Each morning...rain or shine, sleep or no sleep, business or no business....the dogs and I go out onto the mountain for our constitutional.
It is not all bad. Our mountain is at least a 45% grade, so there is plenty of aerobics to burn off the Gruet.
And the day to day check in on what Mother Nature has in store is grounding. There is a reason that all the electrics in your house are tied to a giant iron rod jammed down into the Earth.
Luckily.....one of my duties as a resident on Buck Mountain is to oversee our communal water company. The system serves five houses and an undeveloped lot from a well down on Tularcitos Creek. Two pumps push the water 2500 feet up a canyon to our distribution tanks. My finicky and very well-to-do neighbors insist that the water lines be inspected for leaks at least twice a month. So, my dogs and I dutifully and regularly traipse the length of the system……ignoring the fact that the lines are completely and invisibly buried in the ground, and any leak could be spotted just by looking for water flowing at the foot of the canyon…...
Since the neighbors all live behind high fences and security gates, my “inspection” is of the canyon and the undeveloped piece. It is one of the most serene and beautiful properties around: fourteen acres of mature oaks spread along an old dirt road leading to a rolling meadow The owners live in Marin and I have met them just once in the twenty-five years we have lived on the mountain. They are locked in some personal battle amongst themselves and have turned away dozens of offers to sell.

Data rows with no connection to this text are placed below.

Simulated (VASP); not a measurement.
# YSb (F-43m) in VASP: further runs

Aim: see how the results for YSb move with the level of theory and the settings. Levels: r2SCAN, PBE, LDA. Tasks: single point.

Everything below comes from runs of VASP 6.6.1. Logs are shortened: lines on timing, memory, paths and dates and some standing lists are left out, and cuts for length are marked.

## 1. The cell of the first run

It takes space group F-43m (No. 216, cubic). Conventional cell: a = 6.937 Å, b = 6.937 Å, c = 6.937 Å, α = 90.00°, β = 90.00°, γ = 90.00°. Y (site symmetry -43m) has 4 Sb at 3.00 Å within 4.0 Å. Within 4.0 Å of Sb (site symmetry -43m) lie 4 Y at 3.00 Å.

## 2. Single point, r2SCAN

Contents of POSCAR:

The old dirt road and meadow give the lie to the “California does not have seasons” canard. In summer it bakes despite being on the north and cooler side of the mountain. The air barely moves under the big oaks and the leaves and grasses dry until they sound like cornflakes being crushed under foot. In fall the poison oak and madrone leaves turn out in a riot of oranges and reds, and cool airs flow down the canyons. The fallen leaves go from corn flakes to mulch. The scent of rot….and life to be…is in the air.
The spring is the miracle season. I have never seen any place with more wildflowers. I take a daily count of the species. Seven, twelve, twenty….finally at the peak more than fifty different flowers pop out everywhere I look. This is without leaving the road, or even looking around very much as I march on my silly mission for the water company.
The wild flower process begins in the winter, what I call the Irish Spring. As soon as there is even a day of warmth and wet the greenery starts appearing underfoot. The California Gold hills opposite us belie a subversive, lurking Kelly Green. I know of the riot of flowers to come and I feel guilty trodding the new starts into the ground……Nature is cruel enough without my contributions.
Even so, at the very start of my Irish Spring there is a trace of a path meandering down the middle of the road. I notice that the old dogs tend to stick to it, and I follow along. Meanwhile the young dogs race around everywhere, clueless and careless.
My early training in quantum physics and statistics tells me that our particular pathway of desire is the mean result of all the tracks of all the critters down this particular road….the sum of all the individual places where just enough feet fell to crush out the new life springing up each year. Even the wild puppies are doing their statistical part by randomly hitting the ground their wiser elders have laid out.
There are a lot of deer on the mountain, and the road is littered with bobcat and lion scat as well. I have seen badgers and skunks and cameo appearances of raccoons and wild boar. On the mountain proper there are traces of paths even through the thickest brush and poison oak. For whatever reasons, the critters have their little roads and highways all through their territory.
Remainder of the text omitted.